The need is to get data into the servers faster so that overall runtimes decrease. In Sankar’s view: “The choke point occurs at the movement of enormous amounts of data and metadata between distributed computing elements.This issue applies equally to compute nodes, memory capacity that must be accessed, movement between compute and storage and even movement between various forms of compute, whether it is CPUs, GPUs, purpose-built accelerators, field-programmable gate arrays, and the like.”
Enfabrica claims: “The key to scaling distributed compute performance and capacity rests in the ability to expand, optimize and scale the performance and capacity of the I/O that exists within servers, within every data center compute rack and across compute clusters.” It’s talking about developing a new distributed computing fabric across many, many nodes in a warehouse-scale computing system.

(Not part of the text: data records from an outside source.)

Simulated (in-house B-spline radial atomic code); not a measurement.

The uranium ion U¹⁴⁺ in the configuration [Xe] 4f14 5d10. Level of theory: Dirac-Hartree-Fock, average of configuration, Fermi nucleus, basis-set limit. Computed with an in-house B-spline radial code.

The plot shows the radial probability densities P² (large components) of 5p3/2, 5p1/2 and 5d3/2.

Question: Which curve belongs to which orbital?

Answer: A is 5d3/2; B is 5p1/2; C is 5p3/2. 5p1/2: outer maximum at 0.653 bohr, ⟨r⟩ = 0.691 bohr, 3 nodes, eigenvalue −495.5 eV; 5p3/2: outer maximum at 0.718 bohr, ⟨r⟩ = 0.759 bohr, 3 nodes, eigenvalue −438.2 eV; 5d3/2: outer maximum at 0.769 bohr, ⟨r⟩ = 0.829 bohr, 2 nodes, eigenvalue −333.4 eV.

It says: “Innovations and technology transitions in interconnect silicon will drive substantially higher system I/O bandwidth per unit of power and per unit of cost to enable volume and generational scaling of AI and accelerated computing clusters.
“These technology transitions apply to multiple levels of data center interconnect: network, server I/O and chip-to-chip; multiple layers of the interconnect stack: physical, logical and protocol; and multiple resource types being interconnected: CPUs, GPUs, DRAM, ASIC and FPGA accelerators and flash storage.”
Its view is that “further disaggregation and refactoring of interconnect silicon will deliver greater performance and efficiencies at scale, in turn creating new system and product categories adopted by the market.”
This disaggregation refers to the “functions of network interface controllers (NICs), data processing units (DPUs), network switches, hostbus switches and I/O controllers and fabrics for memory, storage, GPUs and the like.”
Standardization with CXL, Ethernet and PCIe is needed if new technology is to be successfully adopted. Sankar and Weckel say: “Enfabrica is building interconnect silicon, software and systems designed to these same characteristics to provide best-in-class foundational fabrics – from chiplet, to server, to rack, to cluster scale computing.”
Enfabrica wants its SFA universal data moving ASIC and fabric to replace SmartNICs and DPUs by providing a much faster interconnect fabric than any SmartNIC/DPU combination.
This startup, somewhat like the Microsoft-acquired Fungible, wants to replace existing interconnect schemes in warehouse-scale, hyper-distributed datacenters. The number of potential datacenter customers will be relatively small and Enfabrica will have to develop its product in conjunction with potential customers to be certain its technology will match market needs and deliver the benefits it promises. We think it is some years away from general availability.